Director Steven Knight is known for his writing skills by penning a few of Britain’s best films of this millennium including the absolutely fantastic Stephen Frears film “Dirty Pretty Things.” In spite of this, his claim to fame across the pond does not come from his filmmaking,but from creating the immensely popular quiz show “Who Wants To Be A Millionaire.” Needless to say this is a rather cheeky bloke and his film “Locke” undoubtedly showcases this quality in every aspect.
Knight tells us so many details about the film’s singular on-screen character Ivan Locke (Tom Hardy) before he even opens his mouth, which later spews nothing but carefully calculated diction. His BMW SUV suggests he is a wealthy family man, his fashionable clothes label suggest he is a posh businessman, but Locke’s weary eyes say it all. He is a man on his last leg, a man looking for absolution from a past transgression. One subjectively small mistake that could send his fake empire crashing down, which is oxymoronic considering he built this realm by running a concrete distribution company that constructs sky-scrapers.

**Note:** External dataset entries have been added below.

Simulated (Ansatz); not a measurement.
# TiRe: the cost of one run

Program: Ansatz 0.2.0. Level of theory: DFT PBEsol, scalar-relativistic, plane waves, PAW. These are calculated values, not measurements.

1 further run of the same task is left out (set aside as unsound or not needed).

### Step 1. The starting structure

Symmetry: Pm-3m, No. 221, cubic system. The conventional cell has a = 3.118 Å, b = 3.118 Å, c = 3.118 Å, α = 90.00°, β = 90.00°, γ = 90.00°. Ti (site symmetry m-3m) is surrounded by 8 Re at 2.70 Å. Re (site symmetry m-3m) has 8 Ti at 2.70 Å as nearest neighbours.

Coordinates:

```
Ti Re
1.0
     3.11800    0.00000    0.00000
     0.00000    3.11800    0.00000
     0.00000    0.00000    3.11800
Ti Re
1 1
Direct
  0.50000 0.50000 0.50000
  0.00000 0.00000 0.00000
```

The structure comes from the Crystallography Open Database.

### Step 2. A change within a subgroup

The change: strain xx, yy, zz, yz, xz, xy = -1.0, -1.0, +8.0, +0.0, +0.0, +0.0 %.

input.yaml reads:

On the contrary, he is no megalomaniac,but a simple man who has been labeled as running a “tight ship” by one of his clients. This a morality tale about a man who’s at a literal/metaphorical crossroad in his life while he sits in the ultimate hot seat.
Locke is the maestro carefully orchestrating his apparent swan song with a laundry list of phone calls to make on a fateful car ride. With his wife and teenage son at home occupied by a football match he makes his exit with the weight of the world being carried in tow. A simple premise that’s slowly unpacked with poise,precision and a fabulous bit of suspense that takes full advantage of the luxury BMW’s constricting confines.
Knight keeps the film completely focused as Hardy’s performance builds throughout the first half of the near real-time 85 minute experience. Tension is mounting and each tick of the clock eats away at our protagonist’s patience, until a jolt of kinetic energy is projected onto the film via the mental battle Locke has been waging with his departed deadbeat father. This is certainly a daring experiment that demands to be seen in total darkness in order to be utterly consumed by it’s sheer brilliance.
Locke wears many hats depending on whom he is speaking. He delicately speaks to his son with with the tenderness he longed for in his adolescent years, his underling as if he is Leonidas leading the troops into battle, and his wife as if he is begging for a ladle of porridge. You get the sense that this is a vulnerability he is not accustomed to dealing with, given the recipient’s perplexed responses. No matter which identity is assumed Hardy gallantly maneuvers through Locke’s psyche.
“Locke” is kept completely on track with little traffic holding it back along the way. Knight and Hardy are both committed artists that chauffeured the smoothest ride of the pre-blockbuster season.